Dear Lifehacker, I have a few old computers I’m planning to donate to charity, but I want to make sure that all of my data is off them before I give them away. I’d rather not pull out the hard drives since they’re so old. How can I make sure they’re clean before giving them away?Signed, Partially Paranoid
Photo by John Carlson.
Dear Partially Paranoid,
First of all, good on you for donating those old computers to charity, and good on you again for making sure they’re clean and ready for use when your recipient gets them. Thankfully, getting them ship-shape for donation is quick and easy, and it won’t take much work to ensure all of your data is off of them before you drop them off. Here’s how:
Step Zero: Back Up Everything
First: make sure all of your personal data is backed up from all of the computers you’re planning to donate. You don’t want to get halfway through the rest of this only to realise that one of those drives may have something important on them. If you haven’t already, back up all of the computers you’re going to donate. If you’re not sure how, check out our guide to backing up your computer .
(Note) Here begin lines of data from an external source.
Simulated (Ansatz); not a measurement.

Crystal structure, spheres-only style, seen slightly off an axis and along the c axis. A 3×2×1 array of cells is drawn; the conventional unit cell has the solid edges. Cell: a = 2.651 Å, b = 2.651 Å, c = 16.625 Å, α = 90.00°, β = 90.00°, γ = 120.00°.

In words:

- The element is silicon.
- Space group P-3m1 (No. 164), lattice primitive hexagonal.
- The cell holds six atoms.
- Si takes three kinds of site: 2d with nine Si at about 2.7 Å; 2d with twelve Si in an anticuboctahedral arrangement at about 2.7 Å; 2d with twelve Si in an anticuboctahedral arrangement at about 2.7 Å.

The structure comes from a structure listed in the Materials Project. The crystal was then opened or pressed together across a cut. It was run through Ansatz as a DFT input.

Step One: Assemble Your Tools
Once you’re sure all of your data is backed up, you’ll need the tools to help you completely and securely wipe the hard drives in the systems you want to donate. Since you didn’t mention whether the systems were Windows PCs, Macs or a combination of both, we’ll cover all the bases here:
Mac OS: If any of the systems you want to give away are Macs, you’ll need a boot disk other than the drive you want to wipe, whether it’s an OS X DVD or another Mac you can boot normally with the Mac you want to donate connected to it.
If you’re using a Mac OS DVD, just insert the DVD and hold down the C key on startup to boot to the DVD instead of the hard drive. If you’re connecting your Mac to another computer over Firewire, connect the two Macs, boot the one you’re keeping normally, and then boot the other while holding down the T key to start it in Target Disk mode. It will appear as an external drive on your other Mac’s desktop.
If you’re donating a more recent Mac or a Mac running Lion or a Macbook Air without an optical drive or Firewire ports, you can download the newly released Lion Recovery Assistant to create a bootable USB drive or thumb drive.
Windows/Linux PCs: If you’re using Windows, you could just boot up to a Windows DVD and format the drive, but while that’ll clear out the drive for a reinstall, it won’t make sure your data is securely wiped.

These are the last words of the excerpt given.